Saturday, September 26, 2015

Human Resource: THE INTERN


A cozy comedy of human connection with just enough drama to give its sweet conclusion some weight, The Intern is a mostly charming fantasy of intergenerational cooperation. The story follows a lonely retired boomer businessman (Robert De Niro) who is looking for a way to stay busy after the death of his wife. He finds a flyer for a local tech startup looking for senior citizen interns, a gimmicky outreach idea. They want people with experience (and, no doubt, pensions making lack of salary less of an issue) to help the growing online clothing retailer make ends meet. Of course the old guy gets the position, where he finds himself working closely with the company’s busy founder (Anne Hathaway). You might guess that the rest of the film shows that a 70-year-old and a group of twenty- and thirty-somethings can learn from each other, become friends, and all end up slightly happier for it. You’d be right.

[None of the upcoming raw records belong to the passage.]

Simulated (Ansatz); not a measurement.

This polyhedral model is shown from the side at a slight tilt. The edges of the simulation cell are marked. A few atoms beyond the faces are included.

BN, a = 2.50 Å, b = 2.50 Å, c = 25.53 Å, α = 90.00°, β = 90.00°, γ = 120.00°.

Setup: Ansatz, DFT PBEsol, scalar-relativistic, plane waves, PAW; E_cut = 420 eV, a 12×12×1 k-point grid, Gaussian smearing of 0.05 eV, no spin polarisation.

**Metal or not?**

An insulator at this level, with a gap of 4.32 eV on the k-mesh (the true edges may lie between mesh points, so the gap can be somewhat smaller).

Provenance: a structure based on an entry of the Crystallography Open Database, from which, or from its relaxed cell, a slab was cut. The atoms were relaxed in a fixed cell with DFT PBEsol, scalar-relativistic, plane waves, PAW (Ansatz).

Pleasant and comfortable, the movie is soft, fuzzy, and warm—the cinematic equivalent of a fancy comfy sweater fresh from an expensive dryer. It happily goes for surprisingly few cheap shots about the generation gap. De Niro wears a suit every day while his younger colleagues go fairly casual. But there’s no stumbling bumbling how-do-you-work-this-thing shtick. Hathaway is an ambitious techie small business owner juggling devices (and a marriage) while looking to grow her brand. But there’s no kids-these-days digital curmudgeon muttering. It’s not a story about a classy old guy helping a frazzled young lady build a better business. Nor is it a story about an out-of-touch grandpa doddering his way to hip style. Instead, the film in its quiet way asserts that all people are basically the same, friendships are important, and goofy grown children (De Niro’s desk is surrounded by young dopey dudes) and dapper old folks alike can bond over shared values. It’s sweet.

Undeniably sentimental, it’s nonetheless refreshing to see a big studio comedy deal in such small stakes. Hathaway and De Niro have warm sympathetic chemistry basically free of mansplaining, and never once tips over into icky romance. In fact, it’s a light movie about relationships that doesn’t feel an obligation to hit any romantic beats, slipping a few glimpses into subplots simply for extra flavoring. The bulk of the story follows the leads through the ups and downs of daily office life, going to meetings, talking to suppliers, debating strategy, or retrieving a errant nasty email (a stretch). The growing company has its problems, though not so many they can’t have a good masseuse (Rene Russo) on staff as an age-appropriate flirtation for De Niro. The movie is not really interested in the nuts and bolts of business anyway, using its setting as reason for little comic beats (mostly amusing, but occasionally too broad) on the way to its intended and effective gooey center.

Slowly but surely the leads open up to one another. It’s a rare story: an older man and younger woman who become completely platonic friends, admire one another, and provide much-needed support. De Niro meets his boss’s family (stay-at-home dad Anders Holm and adorable little daughter JoJo Kushner) and soon becomes a helpful assistant on that front as well. At work, he encourages an ensemble of young colleagues (Christina Scherer, Zack Pearlman, Jason Orley, Adam DeVine) to have more confidence. It’s a movie with a high-gloss sheen and a brightly photographed sunny disposition. Even when the plot gears turn up some potential melodrama in the final third, things remain bouncy and optimistic. Sure, these people have obstacles to deal with. But they’re so agreeable and capable it’s never much in doubt. You’d be excused for thinking every office of young’uns could use a magic grandpa figure.

Written and directed by Nancy Meyers (It’s Complicated, Something’s Gotta Give, The Parent Trap), an expert in exactly this sort of comfort food cinema, it has her typical beautifully appointed upper-middle-class interiors. Sets – vast open offices, handsome brownstones, and fine hotel rooms – are decorated like a two-page spread in an interior decorator’s portfolio. Characters’ clothes could just as easily be ready for upscale catalogue photo shoots. Every prop – Apple products, Stella Artois, a vintage briefcase – is photographed like it’ll be the basis of a new lifestyle newsletter. It’s all part of the fluffy good feelings, an aspirational setting for an aspirational story that finds a working mom and a retired man finding comfortable friendship, gets young guys a classy role model, and arrives at a cheerfully optimistic conclusion that’s so low-key and deeply sweet I didn’t mind I found myself wondering if this company (or any of the relationships involved) will last. It’s uncomplicated, but so committed to its twinkly feel-good conclusions that it makes sure it has leads so likable you need them to be happy.